My ultimate goal is for this book to reach the far corners of the Earth to lead women to become their authentic selves while still being able to have compassion towards men. We have both been conforming to other people's beliefs and beliefs passed down to us from previous generations.  Not any more, it's time for the truth, our own truth.

So, if you're tired of conforming and being someone you aren't, if you say YES when you mean NO, then my story may help you find yourself while still keeping your relationships intact.

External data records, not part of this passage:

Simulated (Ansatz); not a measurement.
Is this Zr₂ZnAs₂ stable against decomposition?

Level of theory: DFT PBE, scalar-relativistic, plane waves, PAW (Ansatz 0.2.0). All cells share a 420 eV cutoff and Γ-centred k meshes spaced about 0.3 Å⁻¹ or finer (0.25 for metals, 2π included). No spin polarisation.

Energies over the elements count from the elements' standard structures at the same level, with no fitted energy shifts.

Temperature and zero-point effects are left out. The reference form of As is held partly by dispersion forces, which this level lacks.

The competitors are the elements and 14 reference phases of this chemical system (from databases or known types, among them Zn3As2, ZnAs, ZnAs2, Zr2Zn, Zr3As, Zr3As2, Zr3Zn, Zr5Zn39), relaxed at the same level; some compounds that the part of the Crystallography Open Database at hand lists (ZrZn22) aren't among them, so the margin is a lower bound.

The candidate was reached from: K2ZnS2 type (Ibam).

What I went through wasn't easy, there wasn't a road map for me to follow; no one gave me direct instructions. I had to let go and agree to go on this journey without knowing where it would lead. I had to have faith and trust: I had to believe.  I was in search of unconditional love.  Does it really exist?

Step into my shoes and come along with me on my journey to discover what I found out. 

 

Testimonials

"Chental Wilson is a genuine artist who expresses her innermost passions, dreams, fears, and desires through the essence of a  personal breakthrough in her life canvas. In her recent book Chental becomes this mystical canvas, the rainbow of paints, the magical brushes and the heroic painter whom have painted the courageous and honest images of her true self, deepest aspirations and greatest passions. This book is written for those who long to awaken the power of their sleeping giants within.  It is so much the truth that it is us and all that we love, experience, and create; and dare to accept the unprepared challenges to free our authentic selves from the overdue barricaded cocoons and become the ultimate spiritual warriors of life! " 
 
- Dr. Peter Yam,  Naturopathic Doctor

"Chental brings home the essence of living from our heart's truth in a wonderfully raw, authentic voice that makes this book a remarkable page turner! Her powerful stories will inspire you to be the detective in the stories you tell yourself; to shift your perceptions and come to the greatest version of your innermost truth. Chental's pragmatic exercises are daily steps that anyone can utilize to live from a conscious place while emerging into their authentic being."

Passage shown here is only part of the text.